By Reem Abdellatif
CAIRO: Trade in the Middle East and North Africa (MENA) region is expected to expand 131 percent by the year 2026, with metal products being a “driving force” for the region, according to HSBC’s latest Trade Connections report.
Areas of interest in the sector are expected to be non-crude oil and bitumen products, diamond, gold as well as crude oil.
With these rising trends, the region’s governments are looking to expand trade and eyeing sources other than fossil fuels, the report stated.
Egypt, the region’s largest economy, is anticipated to be the fastest growing exporter and importer, expanding trade by 167.40 percent, if the country does not witness further political turmoil.
“Egypt has all the fundamentals for the vibrant economy despite the challenges that it has recently faced, Egypt is part of a region that is increasingly on the radar of international investors, and has a strategic location that connects the East and the West,” Halla Sakr, deputy chief executive officer of HSBC Egypt, said in the bank’s statement.
The country’s flat rolled iron and steel, for example, will be the largest and fastest growing export product with a growth of 21.70 percent over the coming five years, the report stated.
Sakr said the data underlines belief in Egypt’s long-term potential as one of the strategic markets in the region as well as a “priority” country for HSBC group.
While the region’s trade will grow faster than global trade over the same period, the study predicts that the current largest MENA trading partners will continue to be the US, China and India, focusing on the dominance of oil, hydrocarbons and gas.
However, while most of the world’s crude oil resources are fixated in MENA, bank officials underlined the importance of other opportunities.
“While two-thirds of the world’s discovered crude oil reserves are in the MENA region, we shouldn’t just see the region as a pure hydrocarbon story when we look at long-term trade,” Tim Reid, regional head of commercial banking at HSBC Middle East, said in the report.
The pace of industrial growth in MENA overall will continue to grow as the region witnesses an increase in the importance of steel and iron.
Saudi Arabia, as a major player in the region’s economy, is expected to grow by 107.12 percent by 2026 with export trade increasing 5.52 percent in the next five years and imports rising 6.99 percent.
Despite the region’s political upheaval, the global economic downturn, as well as the Eurozone debt crisis, Saudi Arabia fared reasonably well in the past year, according to the report.

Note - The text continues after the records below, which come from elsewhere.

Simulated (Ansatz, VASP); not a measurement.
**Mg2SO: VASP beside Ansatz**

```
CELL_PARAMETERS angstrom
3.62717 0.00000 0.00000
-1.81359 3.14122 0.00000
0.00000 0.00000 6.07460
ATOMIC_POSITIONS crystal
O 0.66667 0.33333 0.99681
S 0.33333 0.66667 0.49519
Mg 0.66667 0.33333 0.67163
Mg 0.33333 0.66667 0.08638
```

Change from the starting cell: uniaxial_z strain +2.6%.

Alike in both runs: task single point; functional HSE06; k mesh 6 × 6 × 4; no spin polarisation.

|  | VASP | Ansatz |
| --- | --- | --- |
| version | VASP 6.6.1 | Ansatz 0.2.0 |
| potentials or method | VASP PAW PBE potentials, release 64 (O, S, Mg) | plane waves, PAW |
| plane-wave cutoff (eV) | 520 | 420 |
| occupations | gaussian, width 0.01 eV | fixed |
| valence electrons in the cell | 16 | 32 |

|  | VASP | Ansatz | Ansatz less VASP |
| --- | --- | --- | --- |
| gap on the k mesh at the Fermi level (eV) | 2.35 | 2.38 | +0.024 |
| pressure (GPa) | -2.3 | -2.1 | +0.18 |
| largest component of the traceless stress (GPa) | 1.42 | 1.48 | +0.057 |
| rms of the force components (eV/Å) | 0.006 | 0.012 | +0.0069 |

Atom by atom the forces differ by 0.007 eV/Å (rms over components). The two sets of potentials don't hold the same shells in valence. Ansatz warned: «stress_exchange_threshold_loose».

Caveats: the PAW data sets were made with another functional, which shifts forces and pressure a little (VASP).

The United Arab Emirates is also predicted to see a huge trade boost with a 5.52 percent increase annually over the next 15 years. Overall trade is expected to grow 124.03 percent by 2026.
In the UAE, however, progress will be fuelled by the “emergence” of trade in electrical apparatus, aircraft, jewelry and oil derived products.
Qatar, which has also fared relatively well despite the global economic downturn and the region’s political turmoil, is predicted to see trade grow 150.74 percent by 2026 and substantially faster than the world over the next 15 years.
“This is due to a strong economic position compared to other countries in the past four years,” the statement said. “Qatar fared well throughout 2011 despite the global economic downturn and the Eurozone debt crisis. In 2012, the country’s general outlook remains positive.”
The most lucrative sectors for MENA for the next five years will be commodities such as ore, lead, rice, wheat and iron ore.
“The region is also developing its own dairy sector and building trade routes from Europe and Africa to enhance its food security and self-sufficiency,” said the report.
“This is shown in the 9.39 percent forecast growth in that sector.”